Such legislation could expose the Registrant to substantial liability.
Such legislation could also dampen the growth in use of the web,
decrease the acceptance of the web as a communications and commercial
medium, or require the Registrant to incur significant expense in
complying with any new regulations. In addition, several
telecommunications carriers, including America's Carriers'
Telecommunications Association, are seeking to have telecommunications
over the web regulated by the Federal Communications Commission in the
same manner as other telecommunications services.

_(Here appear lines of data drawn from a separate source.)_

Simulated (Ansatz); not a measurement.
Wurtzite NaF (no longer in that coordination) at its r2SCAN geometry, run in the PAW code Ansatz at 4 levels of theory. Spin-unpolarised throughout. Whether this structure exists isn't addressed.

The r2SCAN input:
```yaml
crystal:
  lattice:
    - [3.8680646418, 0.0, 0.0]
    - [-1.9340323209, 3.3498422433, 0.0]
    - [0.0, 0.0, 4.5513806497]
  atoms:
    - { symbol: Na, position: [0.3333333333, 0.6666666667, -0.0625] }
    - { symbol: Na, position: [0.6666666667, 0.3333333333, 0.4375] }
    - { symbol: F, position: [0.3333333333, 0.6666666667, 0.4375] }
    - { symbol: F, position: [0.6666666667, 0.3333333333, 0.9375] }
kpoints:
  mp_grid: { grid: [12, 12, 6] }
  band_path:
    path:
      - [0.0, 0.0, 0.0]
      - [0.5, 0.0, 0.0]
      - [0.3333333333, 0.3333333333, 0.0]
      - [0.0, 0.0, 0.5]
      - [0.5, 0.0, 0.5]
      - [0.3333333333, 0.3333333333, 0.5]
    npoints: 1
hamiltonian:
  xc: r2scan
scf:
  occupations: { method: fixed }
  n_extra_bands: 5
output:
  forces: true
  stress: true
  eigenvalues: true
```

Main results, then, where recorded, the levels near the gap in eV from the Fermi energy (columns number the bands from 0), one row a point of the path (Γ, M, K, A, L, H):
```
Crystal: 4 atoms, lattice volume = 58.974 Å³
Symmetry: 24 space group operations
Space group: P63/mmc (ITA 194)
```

     Because the growing popularity and use of the web has burdened
the existing telecommunications infrastructure and many areas with
high web use have begun to experience interruptions in phone service,
local telephone carriers, such as Pacific Bell, have petitioned the
FCC to regulate ISPs and Sops and to impose access fees.  Increased
regulation or the imposition of access fees could substantially
increase the costs of communicating on the web, potentially decreasing
the demand for its products and media properties. A number of
proposals have been made at the federal, state and local level that
would impose additional taxes on the sale of goods and services
through the Internet.  Such proposals, if adopted, could substantially
impair the growth of electronic commerce, and could adversely affect
the Registrant's opportunity to derive financial benefit from such
activities.

     The Digital Millennium Copyright Act, which is intended to reduce
the liability of online service providers for listing or linking to
third-party web sites that include materials that infringe copyrights.
Also the Children's Online Protection Act and the Children's Online
Privacy Act, which will restrict the distribution of certain materials
deemed harmful to children and impose additional restrictions on the
ability of online services to collect user information from minors.
Further, Congress recently passed (and the President has signed into
law) the Protection of Children from Sexual Predators Act, which
mandates that electronic communication service providers report facts
or circumstances from which a violation of child pornography laws is
apparent.  The Registrant is currently reviewing these pieces of
legislation, and cannot currently predict the effect, if any, that
such legislation will have on its business.  There can be no assurance
that such legislation will not impose significant additional costs on
its business or subject the Registrant to additional liabilities.

     In addition, a number of other countries have announced or are
considering additional regulation.  For example, the European
Commission privacy directive restricts the use of personal information
without the consent of both the individual and that individual's
government.  Such restrictions could jeopardize the future of e-
commerce in and with the European Union.  In addition, the European
Commission is expected in the near future to propose a directive
concerning the liability of online service providers for activities
that take place using their services.  Such laws and regulations could
fundamentally impair the Registrant's ability to provide Internet
services, or substantially increase the cost of doing so.  Moreover,
the applicability to the Internet of existing laws governing issues
such as property ownership, copyright, defamation, obscenity, and
personal privacy is uncertain.  The Registrant may be subject to
claims that its services violate such laws.  Any such new legislation
or regulation in the United States or abroad or the application of
existing laws and regulations to the Internet could have a material
adverse effect on its business, operating results, and financial
condition.  Due to the global nature of the web, it is possible that
the governments of other states and foreign countries might attempt to
regulate its transmissions or prosecute the Registrant for violations
of their laws.  The Registrant might unintentionally violate such
laws.  Such laws may be modified, or new laws enacted, in the future.
Any such developments may have a materially adverse effect on its
business, results of operations, and financial condition.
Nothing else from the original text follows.